How to Crush It on Twitter: David Perell and Matthew Kobach Workshop
How to Crush It on Twitter: David Perell and Matthew Kobach Workshop
Author: David Perell and Matthew Kobach URL: https://www.youtube.com/watch?v=P5d6zm3YbqM One-line: A workshop on using Twitter as a networking-and-learning engine — write with compression and novelty, curate your feed ruthlessly, own a hyper-specific niche, and post consistently until the audience teaches you what works.
Key claims
- Twitter is a networking-and-learning network first. “Twitter is the most amazing networking and learning network ever built” (Bill Gurley). On it you can build a network “solely based on your clarity and quality of thought.”
- VCs crush it on Twitter because the job rewards novelty. Their work is to have ideas others don’t (VC Twitter, Venture Capital) — “be a contrarian without going too far.” See Tyler Cowen’s Why is VC Twitter so peculiar?.
- People don’t read Twitter like a book. Catch attention, then give context. Limit to no more than two pieces of clickable text (link, hashtag, mention) so a post doesn’t look spammy. Reward compression: “Don’t use 5 words when two words will do.”
- Curate your feed like a healthy meal. Find good people in the retweets of people you already like; unfollow anyone who stresses or spams you; limit “ice cream” accounts that are fun but empty.
- Every tweet should have one idea. The first line is the subject line of an email — give it its own line because it looks better. Formatting/brevity is why Kobach drafts on a test account.
- Own a hyper-specific niche, then expand. Not wine, not white wine, not French white wine — white wine from one specific region. Once you have followers (6–8 months out) you can broaden.
- Post every day for 30 days, then learn from the data. “Your audience tells you how to format a tweet, how to word a tweet, and what your content should be. You don’t tell them.” Integrate what works, ditch what doesn’t, repeat — the compound effect makes the account more than the sum of its parts.
- Become a lighthouse for like-minded people. Matthew Kobach can reach anyone in finance and get a response within hours. Reply to big accounts — but only when you genuinely add to the conversation.
Notable quotes
“Twitter is the most amazing networking and learning network ever built.” — Bill Gurley
“Twitter is great for writers, investors, and entrepreneurs because when you post your thoughts you get instant feedback that’s more unfiltered than anything you’ll get face to face.” — Allison Allen
“Twitter is the writing improvement tool that we’ve never had in human history.” — David Perell
“Become a lighthouse for likeminded people.”
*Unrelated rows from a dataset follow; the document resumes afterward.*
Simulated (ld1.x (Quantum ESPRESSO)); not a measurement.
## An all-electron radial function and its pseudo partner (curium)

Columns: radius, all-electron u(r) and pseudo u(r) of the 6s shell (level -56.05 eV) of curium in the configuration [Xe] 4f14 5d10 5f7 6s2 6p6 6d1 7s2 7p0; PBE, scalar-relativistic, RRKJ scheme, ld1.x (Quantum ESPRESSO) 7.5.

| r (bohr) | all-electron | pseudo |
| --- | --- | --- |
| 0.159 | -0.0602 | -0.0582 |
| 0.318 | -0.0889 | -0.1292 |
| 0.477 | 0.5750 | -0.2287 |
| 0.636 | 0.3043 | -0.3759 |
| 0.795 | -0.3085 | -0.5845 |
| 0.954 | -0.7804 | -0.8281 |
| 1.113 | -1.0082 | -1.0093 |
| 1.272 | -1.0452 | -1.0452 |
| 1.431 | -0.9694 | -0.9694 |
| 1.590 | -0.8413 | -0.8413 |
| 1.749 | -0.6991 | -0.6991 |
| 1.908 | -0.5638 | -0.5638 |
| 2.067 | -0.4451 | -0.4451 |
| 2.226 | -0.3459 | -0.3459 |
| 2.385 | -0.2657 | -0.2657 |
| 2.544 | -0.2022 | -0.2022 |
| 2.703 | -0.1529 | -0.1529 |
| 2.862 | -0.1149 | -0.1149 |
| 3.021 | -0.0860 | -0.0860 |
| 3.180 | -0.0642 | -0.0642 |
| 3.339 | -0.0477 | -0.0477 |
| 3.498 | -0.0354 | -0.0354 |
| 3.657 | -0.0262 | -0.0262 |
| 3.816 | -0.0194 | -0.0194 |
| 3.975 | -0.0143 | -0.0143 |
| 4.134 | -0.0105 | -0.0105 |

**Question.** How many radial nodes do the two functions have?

“I try to write for an hour every day and I make sure not to have my phone next to me. When I read books I make sure not to have access to my twitter. If you’re more than 7 seconds away then you’ll be so much less distracted.” — David Perell
“When people know that others are going to step into our minds, we want to make sure everything is cleaned up.” — David Perell
“You want your audience to say, ‘Whoah, I’ve always known that but didn’t know how to put it into words!’”
Notes — David’s presentation
- How to write a good tweet
- Compression — Twitter rewards taking an idea and putting it into a small amount of space.
- No spam — don’t use hashtags; limit a tweet to “no more than two pieces of clickable text” (a link, a hashtag, a mention). You can break your own rule, but always go for quality and clarity.
- Simplicity — catch people first, then give them context.
- Novelty — VCs spend a lot of time thinking about novelty; novelty is what makes people react positively (VC Twitter).
- Curate your feed
- Your Twitter presence
- Your pinned tweet introduces people to you. Note-taking is a conversation with your past self.
- Every tweet = a single idea; “your presentation is as important as your content.” First line = the subject line of an email.
- Reply to people with big followings — but only when you truly add to the conversation.
- Bio: state your job (credibility) and what to expect when someone follows you.
- Hone your strategy: tweet every day for 30 days and learn from your successes.
- On tweeting about articles: create a “curiosity gap” so readers need to read the piece to feel complete.
- A pseudonym is fine where appropriate — adds mystery and protection.
- Related watch: The Defiant Ones (movie) (#movies-to-watch) — https://www.youtube.com/watch?v=wgztAU7p-WM
- The 7-second rule on distraction: keep your phone/Twitter more than seven seconds away while writing or reading (#The 7 Second Rule).
Notes — Matthew’s presentation
- Start with strategy — “Someone should follow me because ______.” Keep the reason very specific at first.
- Own your niche — be unbelievably niche; the more specific you are, the more unique you are. Expand only once you have followers (6–8 months down the road).
- Post consistently — post every day for 30 days, then audit engagement: keep what worked, ditch what didn’t, repeat until successes outnumber failures. Use the compound effect; “we have two masters: engagement and ourselves — the best accounts marry those two.”
How it connects
- David Perell / Matthew Kobach — the two instructors; they met on Twitter.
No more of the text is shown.